Interesting People mailing list archives

IP: Secretive court to wield greater power in hunt for terrorists


From: David Farber <dave () farber net>
Date: Tue, 06 Nov 2001 11:56:06 -0500



http://www.cleveland.com/world/plaindealer/index.ssf?/xml/story.ssf/html_sta
ndard.xsl?/base/news/10049562748631240.xml

Secretive court to wield greater power in hunt for terrorists

11/05/01

Anne Gearan Associated Press

Washington

- It meets for a few days each month in a windowless room in the Justice
Department basement, a highly secretive court that can shape how the
government spies on some U.S. residents.

Already viewed warily by civil libertarians, the court will grow more
powerful as a result of the tougher anti-terrorism laws President Bush
signed into law last month.

The court considers requests, almost always from the FBI, for warrants and
searches related to foreign intelligence operations inside the United States.

>From what little is known of the operation, the warrants typically allow
the government to listen in on suspected spies or terrorists.

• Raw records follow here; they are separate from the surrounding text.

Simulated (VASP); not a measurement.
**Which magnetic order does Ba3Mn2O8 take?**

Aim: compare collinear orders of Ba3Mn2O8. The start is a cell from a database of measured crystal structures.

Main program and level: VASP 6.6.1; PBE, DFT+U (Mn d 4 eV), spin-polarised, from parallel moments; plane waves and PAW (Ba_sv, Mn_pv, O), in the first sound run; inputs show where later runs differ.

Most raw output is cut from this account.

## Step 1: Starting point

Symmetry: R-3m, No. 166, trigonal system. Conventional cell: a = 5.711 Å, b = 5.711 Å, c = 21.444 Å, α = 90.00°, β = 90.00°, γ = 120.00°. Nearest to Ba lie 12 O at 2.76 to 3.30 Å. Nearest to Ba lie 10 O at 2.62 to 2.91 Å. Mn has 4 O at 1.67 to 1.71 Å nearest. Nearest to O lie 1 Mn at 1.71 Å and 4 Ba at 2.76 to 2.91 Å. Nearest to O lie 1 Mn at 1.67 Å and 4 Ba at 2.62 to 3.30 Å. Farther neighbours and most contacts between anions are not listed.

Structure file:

Civil liberties and privacy watchdogs say the court established by the
Foreign Intelligence Surveillance Act now will be free to approve more and
broader wiretapping against a wider range of people. The government may
never have to disclose who was targeted, or why.

"FISA already had just the minimal trappings of a judicial process," said
David Sobel, a lawyer with the Electronic Privacy Information Center. The
anti-terrorism measures "chip away at the very minimal procedures that
currently exist."

The court has approved thousands of warrants since it was established by
Congress in 1978, and only once has turned down the government.

Civil libertarians have always been uneasy with the law and the court,
because FISA allows the government to do things in the name of national
security that would be illegal or unconstitutional if done as part of a
regular criminal investigation.

Under FISA, domestic surveillance can begin once the government shows a
suspect is probably a "foreign power or agent of a foreign power."

Law enforcement must meet a higher standard - probable cause that a crime
was committed - to get an ordinary criminal warrant for wiretapping or
other electronic intrusion.

The different standards were permitted because secret FISA surveillance is
supposed to help protect the country, rather than gather information about
a particular person that could be used against them in court.

The new anti-terror laws effectively eliminate that distinction, said Kate
Martin, director of the Center for National Security Studies.

"They totally erased it. Now the primary purpose can be law enforcement,"
she said.

"We think it renders the statute unconstitutional."